Hong Kong billionaire Li Ka-shing (李嘉誠), who predicted China’s stock market bubble would burst in 2007, said the global economy would not recover this year and told investors to be “cautious” about buying shares, especially with borrowed money.
“The worst is over for the global economy,” Li, Asia’s second-richest man, said yesterday after his companies, Cheung Kong (Holdings) Ltd (長江實業) and Hutchison Whampoa Ltd (和記黃埔), posted better-than-estimated first-half earnings.
“Yet it’s too optimistic to say the global economy has reached a turning point. The degree of decline has shrunk but that doesn’t mean it has stopped shrinking,” he said.

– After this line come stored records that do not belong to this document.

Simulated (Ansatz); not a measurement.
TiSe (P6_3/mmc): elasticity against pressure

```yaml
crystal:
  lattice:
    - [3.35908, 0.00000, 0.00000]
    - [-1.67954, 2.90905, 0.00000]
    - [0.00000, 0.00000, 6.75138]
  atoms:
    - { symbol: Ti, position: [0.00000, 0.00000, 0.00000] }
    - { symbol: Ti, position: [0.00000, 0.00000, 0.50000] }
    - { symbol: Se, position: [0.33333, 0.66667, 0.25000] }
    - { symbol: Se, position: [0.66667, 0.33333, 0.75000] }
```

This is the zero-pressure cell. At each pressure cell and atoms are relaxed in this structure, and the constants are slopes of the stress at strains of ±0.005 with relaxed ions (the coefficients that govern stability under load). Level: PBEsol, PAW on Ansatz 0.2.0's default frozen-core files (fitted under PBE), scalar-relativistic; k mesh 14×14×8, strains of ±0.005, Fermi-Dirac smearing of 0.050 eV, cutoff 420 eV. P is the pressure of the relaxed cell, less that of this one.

Predictions from 81-year-old Li are closely watched in Hong Kong, where the media has dubbed him “Superman” for his investing acumen.
Home prices in the territory have risen 15 percent since March, when he told investors to buy real estate.
Li said investors should avoid margin trading or borrowing to buy stocks when prices are too high.
“I won’t buy stocks today,” Li said. “It’s not that I wouldn’t buy at all, but if the prices are too high, I will be very careful. For example, if the PE [price-earnings ratio] is low and the dividend yield is okay, and the stock isn’t overbought, I will buy.”
SHANGHAI LISTING
Li said he was considering listing his companies in Shanghai.
“Possible. Possible. But I will be more careful in this matter because I am representing a lot of shareholders,” Li said. “I will be more careful about the details, rules and requirements. But yes, if you ask me about listing in Shanghai, I am considering it.”
The benchmark Shanghai Composite Index has jumped 72 percent this year, compared with a 45 percent gain in the Hang Seng Index.
Hutchison, the world’s largest container port operator, has risen 50 percent in Hong Kong trading this year, even as China’s exports dropped 22 percent in the first seven months. Cheung Kong stock has fallen 33 percent in Hong Kong this year.
Cheung Kong, Hutchison’s largest shareholder and the world’s second-largest real estate developer by market value, said yesteday net income gained 4.7 percent to HK$11.5 billion (US$1.5 billion), almost double analysts’ estimates. Hutchison posted a 33 percent decline in first-half profit as the global recession curbed sales at mobile-phone and retail units and cut port traffic.
Global trade has shrunk and interest rates will not rise in the short term, Li said at a press conference after the results were announced. He said the worst was over for containerized shipping and the pace of the decline in Asia would slow.
“Globally, ports are steadier compared with 2008,” Li said. “They fell, but the degree of decline from now onwards won’t be as severe as in the past few months.”
That global scope hurt earnings at Hutchison, operator of container terminals in 49 ports, including Hong Kong; Felixstowe, U.K.; Buenos Aires; Freeport, Bahamas; Sohar, Oman; and Amsterdam. Falling oil prices eroded Hutchison’s energy earnings.
INCOME DROP
Hutchison’s net income dropped to HK$5.76 billion, or HK$1.35 a share, from a restated HK$8.6 billion, or HK$2.01, a year earlier, the company said in a statement to the Hong Kong stock exchange.
Continued losses at Hutchison’s 3 Group, its high-speed mobile-phone companies in markets including the UK and Italy, come in a year that Li plans for the unit to become profitable.
Cheung Kong benefited from a 22 percent increase in Hong Kong home prices and a tripling in the fair-value gain from its investment properties.
Canning Fok (霍建寧), managing director of Hutchison Whampoa, said 3G losses would narrow this year, declining to reiterate Li’s March forecast of breaking even.
“Given the economic situation, we are being more conservative,” Fok said.